Documentation of a design solution for the current G Street Plaza in Downtown Davis, created by my teammates and myself and presented to City Council. Inspiration for the proposal was from Davis residents and visitors.

The city of Davis tasked us with the challenge to reimagine and redesign the current G Street Plaza. In need of maintenance, the current plaza is fraught with several challenges. The plaza’s focal point is an old fountain that the City converted into a planter. Besides the planter, benches, and an artisan fence, the plaza fosters no sense of community. Additionally, the plaza is the location for many public urination and public nuisance citations. Individuals experiencing homelessness often inhabit the plaza or use it for storage of personal items. All these factors negatively affect the vitality and ambiance of this downtown space. 
The City’s and our vision is to reimagine this space as a dynamic, engaging gathering area. Objectives include:
1. Creating a public space that promotes public health, happiness, and well-being. 
2. Improving the vitality of downtown by enhancing a space that integrates public art, supports live performance, and public interaction
3. Promoting the economic health of local businesses and overall downtown strength.

My team went out to interview pedestrians in Downtown Davis to get an idea of people’s opinions of the plaza. We reached out to UC Davis undergraduate and graduate students, alumni, visitors, local businesses, the elderly, and more. There were many positive comments and views about downtown Davis in general, but a few differed from the norm, thinking that people in Davis weren’t the friendliest and there was an obscure artistic culture in the city.
We decided to focus on Davis resident John because he was one of the few people who dislikes Downtown Davis. He voiced his concerns about how people in Davis aren’t always friendly to him, and it’s a place where pedestrians and drivers are inconsiderate.
We met John during his shift at Copyland. We found out that he’s from Compton in LA, and he likes to draw in his free time. We instantly felt a connection to John and his story because of his kind and friendly character. He stressed the importance of friendliness and compassion. From talking to him, we were surprised to find out that his day only consists of going to work and then going straight home. Despite being surrounded by people his own age, he chooses to stay home and isolate himself.
John’s point of view showcases the extreme side of just one Davis resident. However, he is still just like everybody else--especially like a lot of students and people his age-- looking for his place in the world, trying to find some way to belong. Through his eyes, we have discovered that everyone, regardless of where they are from or why they’re here, want to feel like they’re connected. We found that the best way to combat his problem would be by designing something that not only peaks his interest, but also allows him to build a network of people who share these similar interests. 
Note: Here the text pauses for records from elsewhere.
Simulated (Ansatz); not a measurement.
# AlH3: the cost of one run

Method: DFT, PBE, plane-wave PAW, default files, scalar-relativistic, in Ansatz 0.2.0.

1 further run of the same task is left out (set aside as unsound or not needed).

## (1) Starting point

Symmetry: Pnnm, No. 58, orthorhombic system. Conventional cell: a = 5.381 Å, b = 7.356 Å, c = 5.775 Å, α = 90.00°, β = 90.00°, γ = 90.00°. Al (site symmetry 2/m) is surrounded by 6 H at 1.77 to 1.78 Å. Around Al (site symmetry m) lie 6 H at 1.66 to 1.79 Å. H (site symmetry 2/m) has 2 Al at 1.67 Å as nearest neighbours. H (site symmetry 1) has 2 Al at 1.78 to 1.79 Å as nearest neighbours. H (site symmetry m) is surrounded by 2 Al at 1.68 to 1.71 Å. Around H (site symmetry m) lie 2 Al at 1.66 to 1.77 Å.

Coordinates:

To find possible solutions for our problem, I asked these questions: How might we make Downtown Davis John’s favorite place to hang out? How might we make John feel like the coolest dude around when he’s in Downtown Davis?
I came up with many possible solutions shown here but with the help of my classmates, I narrowed down to three concepts to try out with our classmates. We tested out the interactive public art wall, compliment board, and a graffiti wall. We chose these because John mentioned his interest in doodling and art, and these would provide an outlet for him to do his passion.
With the interactive public art wall, we came up with a prompt for people to interact with. People used different materials to answer the prompt, and the outcome was creative ideas being put on our wall. Feedback from classmates included that they liked having a prompt so they didn’t have to think of what to put up themselves.
The compliment wall showed that people felt pressured and stressed trying to come up with compliments for hypothetical strangers. Also, one person wrote something mean. So that idea was quickly scrapped.
In the end, the graffiti wall reigned the most interaction. At first, people were intimidated to approach an empty wall with no prompt. But once someone started working, others were encouraged to join. What we didn’t expect was how collaborative the graffiti wall became. They had a larger sense of creative freedom to put whatever they wanted once the pressure of going first was removed.
Our first iteration was in our classroom with the three concepts. After deciding that the graffiti wall was the one we wanted to move forward with, we continued with our second prototype and iteration.
For our second iteration, I put up a simple prototype at my friend’s birthday party with some quick post-its as a short explanation. People were happy interacting with the wall -- both participators and observers. A couple friends texted me the next morning asking, “can you send me a photo of how the wall looks? I want to see what people added to my drunk drawings!” This spoke to the collaboration aspect of the graffiti wall and people wanting to see a community working on something together. 
We wanted to test this on a more realistic scale for our third iteration, so we printed out the prompt more professionally to accommodate with our third prototype. In actual execution, this flyer would be something we pass out and promote on social media before the wall is presented to the public. Along with that, we figured out places downtown to put these posters up, one by Philz Coffee, and another by Temple Coffee.
We decided to stick with the graffiti wall idea because of its popularity and favoritism by most of our users. Another factor was to appeal to John’s affinity for Compton and LA, and we thought that graffiti would reflect the streets of LA. The idea isn’t to emulate LA in Davis, but rather use this popular art style to bring its community members together and use their ideas as a platform to expand Davis’s unique art culture. This concept appeals to the most important factor of the wall’s ability to encourage mass collaboration. We thought that if the wall could appeal collaboration, it would help John feel more secure and part of something bigger than himself, as well as his fellow contributors. 
Looking back, our prototypes were successful because we made the activity of contributing to the wall easy and accessible. We provided markers and pens as a means of skipping the hassle for finding a tool to contribute with and moving straight to the imagination part. The pens and markers served as building blocks for their imagination. In reality, it would be beneficial to provide paint and materials, as we provided the poster and markers during our prototypes.
Moving forward, we recommend the graffiti wall be incorporated in the G Street Plaza redesign. Through our process, we realized that Davis community members are craving a connection to this city. They want to feel like they belong here, especially college aged kids like John who are at a vulnerable time in their lives. This design encourages citizens to collaborate with each other and the environment itself. It also provides more public art, but uniquely is created by the public themselves. All in all, we think this project is really about making people feel like they are a part of something bigger than themselves. 
The sketches provide different ways we think the city can go about using the space to incorporate the graffiti wall to G Street Plaza. Different formats provide different pros and cons for the area, whether it be more sunlight, more room for more planters, more distance between the walls and the proposed public bathrooms, along with many other factors to consider.